Harvey Milk Predicted His Assassination
During his political campaign, Harvey Milk received constant death threats and ultimately predicted his assassination. Fearing for his life, Milk began recording his thoughts, including who should succeed him when he died.
In his most stunning recording, Milk says, “If a bullet should enter my brain, let that bullet destroy every closet door.” Less than a year into his first term, Dan White shot and killed Harvey Milk and George Moscone. When tried in court, White was given a reduced sentence after his lawyer argued he was high on Twinkies. That story is up next!
The Twinkie Defense Saved Dan White From A Life Behind Bars
Dan White was convicted of voluntary manslaughter and received a seven-year prison sentence after his lawyer successfully used the “Twinkie defense.” Doug Schmidt, White’s attorney, claimed his client was depressed after losing his job and binged on Twinkies.
Depressed and high on Twinkies, White supposedly committed the murder. The jury bought Schmidt’s sugary take and reduced his charge from first-degree murder to voluntary manslaughter. Less than two years after being released from prison, White’s marriage fell apart, and he committed suicide.
The Castro Rioted After White’s Conviction
After Dan White was convicted of voluntary manslaughter instead of first-degree murder, the gay citizens of San Francisco stormed City Hall. The demonstration began with “Avenge Harvey Milk” chants and quickly escalated to the destruction of property. In total, damages caused cost more than one million dollars.
Police were seen with Dan White wearing “Free Dan White” shirts pre-trial. After events settled down, an undersheriff said, “The more I observed what went on at the jail, the more I began to stop seeing what Dan White did as the act of an individual and began to see it as a political act in a political movement.”

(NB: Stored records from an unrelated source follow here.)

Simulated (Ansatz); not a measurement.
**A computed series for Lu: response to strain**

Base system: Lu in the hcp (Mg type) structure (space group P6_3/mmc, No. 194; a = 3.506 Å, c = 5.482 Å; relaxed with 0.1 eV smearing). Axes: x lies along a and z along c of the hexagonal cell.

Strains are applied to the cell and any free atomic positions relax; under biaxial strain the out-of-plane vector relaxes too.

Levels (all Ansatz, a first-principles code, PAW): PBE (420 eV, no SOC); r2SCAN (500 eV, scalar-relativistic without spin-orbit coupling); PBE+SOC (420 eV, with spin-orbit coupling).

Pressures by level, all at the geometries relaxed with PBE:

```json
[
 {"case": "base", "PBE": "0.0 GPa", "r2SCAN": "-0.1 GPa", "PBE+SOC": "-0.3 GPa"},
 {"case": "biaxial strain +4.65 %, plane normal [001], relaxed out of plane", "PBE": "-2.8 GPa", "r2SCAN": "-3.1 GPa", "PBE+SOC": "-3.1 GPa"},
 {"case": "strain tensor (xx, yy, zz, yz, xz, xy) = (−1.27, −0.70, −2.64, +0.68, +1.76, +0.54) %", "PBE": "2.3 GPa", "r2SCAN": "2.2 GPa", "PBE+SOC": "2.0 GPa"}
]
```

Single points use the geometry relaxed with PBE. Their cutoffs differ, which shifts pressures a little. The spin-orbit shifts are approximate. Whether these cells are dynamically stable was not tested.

Harvey Milk Helped Pass A Major Discrimination Ban
Harvey Milk pushed for a significant discrimination ban his only year in office. The measure assured equal rights for employment or housing regardless of someone’s sexual preferences. Only one person voted against the measure; Dan White. The measure became law in March 1978.
Later that same year, California Senator John Briggs proposed a ban on gay teachers. Milk spent the Summer fighting against the bill, working to gain enough support to defeat it on the ballot. When votes were counted, the proposition lost by one million votes.
He Worked On Hair While Still In New York
Harvey Milk let himself indulge in his love for music after meeting Tom O’Horgan in New York. Milk and O’Horgan became lovers and worked on Hair together. Working in finance during the day, Milk became political at night, joining Vietnam War protests with his new boyfriend.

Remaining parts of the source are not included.